Greekgeek's Squidoo Lensblography

A Behind-The-Scenes Look at My Squidoo Lenses

Eighth Lens: Acropolis of Athens

December20

My next lens is part II of Ancient Greece Odyssey: The Acropolis of Athens, posted 5/22/07.

What This Lens is About

My third day in Athens, visiting the Parthenon and monuments of the Acropolis. Originally it also covered the Museum of Athens, but that’s now a separate lens.

Excerpt

The Parthenon was massive, powerful, yet as familiar as my hand. There it stood high over Athens in the blue sky, sun, and open air. The wind was gentle, yet its soft breath added a sense of timeless presence and the natural world. Birds added a lively presence to silent stone: pigeons, doves, magpies, sparrows and swallows.

The old marble is faint gold. How many have walked there? I nearly shed my shoes again, but we had to keep moving. Our guide, Anna, provided a quick orientation to the Acropolis: the sack by the Persians, the Periclean building program (Parthenon’s dates: 448-447 BCE), the Parthenon’s use and the damage it suffered in recent millennia.

Why I Made This Lens

Yet again, my goal for Ancient Greece Odyssey is to share my journey to and love of ancient Greek sites.

Things I Learned Making This Lens

Vary blocks of text and photo galleries. Too much of anything gets long. I also found and linked to a good site on Greek art history where my readers could go for more details instead of filling the lens with too much info.

Things I DIDN’T Learn Making This Lens

Yet again I tried to cover too much on one lens: a whole day in Athens which included multiple museums and monuments. Keep lenses focused on one topic. Don’t use artificial divisions like days. Break your topic into smaller chunks and link lenses together. I later broke the “museums” section onto a separate lens.

Lens Stats and Milestones

As of today: Lensrank #32,795, 14 ratings, 4 favorites, 6734 lifetime visitors.

Best lensrank achieved: #943. Lifetime earnings: $27.58.

Related Lenses:

Link:

Part Two: The Acropolis of Athens

Fourth Lens: Photos of Athens

December14

I originally created my Photos of Ancient Athens as an index to my Ancient Greece Odyssey travel diary on May 7, 2007.

What This Lens is About

It’s an index to all my photos of ancient Athens — monuments and Greek art — plus recommended books and links on ancient Greece.

Excerpt

Temple of Hephaistos in Athenian Agora. 1st May.

Why I Made This Lens

Originally, I was thinking of Ancient Greece Odyssey as if it were an online e-book. Books should have indexes! So I made this lens as an index to help people find every single photo, recommended link and bit of info across all my Ancient Greece Odyssey series of lenses.

Things I Learned Making This Lens

It is too hard to make an index of an online e-book as a Squidoo lens. It’s too much material on one webpage. Lenses need FOCUS. So I stopped keeping this lens updated.
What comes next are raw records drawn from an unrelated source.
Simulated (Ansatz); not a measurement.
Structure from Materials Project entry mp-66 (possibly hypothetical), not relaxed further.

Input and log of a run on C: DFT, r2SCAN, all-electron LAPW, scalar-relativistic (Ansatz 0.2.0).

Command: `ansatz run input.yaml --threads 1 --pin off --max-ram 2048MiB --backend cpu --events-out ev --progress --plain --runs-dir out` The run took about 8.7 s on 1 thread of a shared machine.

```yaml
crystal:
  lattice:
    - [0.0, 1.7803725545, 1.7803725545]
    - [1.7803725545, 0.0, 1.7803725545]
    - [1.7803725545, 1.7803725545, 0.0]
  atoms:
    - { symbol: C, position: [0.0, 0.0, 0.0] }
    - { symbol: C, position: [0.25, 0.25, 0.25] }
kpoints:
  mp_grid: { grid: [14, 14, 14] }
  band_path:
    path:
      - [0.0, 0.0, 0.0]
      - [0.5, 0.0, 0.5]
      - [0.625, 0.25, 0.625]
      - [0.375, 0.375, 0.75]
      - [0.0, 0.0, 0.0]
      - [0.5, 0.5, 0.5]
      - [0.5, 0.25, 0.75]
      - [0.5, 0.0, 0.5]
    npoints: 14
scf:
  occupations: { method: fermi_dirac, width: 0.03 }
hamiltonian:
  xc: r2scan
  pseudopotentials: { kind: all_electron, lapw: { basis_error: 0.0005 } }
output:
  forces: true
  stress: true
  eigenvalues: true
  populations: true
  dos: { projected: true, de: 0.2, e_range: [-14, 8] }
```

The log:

Today I finally tackled this problem lens. I had three choices:

  • I could delete it as a failure.
  • I could turn this lens into a table of contents to all of Ancient Greece Odyssey, so that it became a lensography for my Greece lenses.
  • I could reorganize the content I wrote on this lens to make it more focused.

Deleting a lens is almost never useful. There’s always the possibility it could get some traffic and earn a few pennies. In fact, according to the stats tab on the dashboard, this lens draws a lot of traffic — through image searches! People come to this lens for its photos.

I realized that if I deleted the long list of photos and turned this lens into a lensography, I’d lose all that image traffic. Instead, I reworked the lens to focus on the content that’s bringing traffic.

I added alt names to each image to help boost traffic/SEO. I put them in a more logical order. And I made them into clickable links — if someone clicks on them, they get full-sized versions of each photo. Why? Clicks boost lensrank! Plus the links include the filenames of the images, which means more SEO-boosting content.

I also made the decision to license my photos through Creative Commons for non-commercial purposes, on the condition that people link to the front page of Ancient Greece Odyssey if they use any photo. Why? Backlinks boost search engine standings. Offering images for Creative Commons is one way to get people to make backlinks to your site.

So what did I learn? Image-heavy lenses draw a HUGE amount of image traffic. If you have photos, exploit them. They’re original content, just as much as text!  NAME your photos with keywords, give them alt-tags, and you will get image search traffic! Need help? See my How to Upload Images on Squidoo tutorial for more info.

Related Lenses (Ancient Greece Odyssey)

Lens Stats and Milestones

As of today: Lensrank #28,695 2 ratings, 1 favorites, 4430 lifetime visitors.
Best lensrank achieved: #3063. Lifetime earnings: $7.81+ some sales of designs.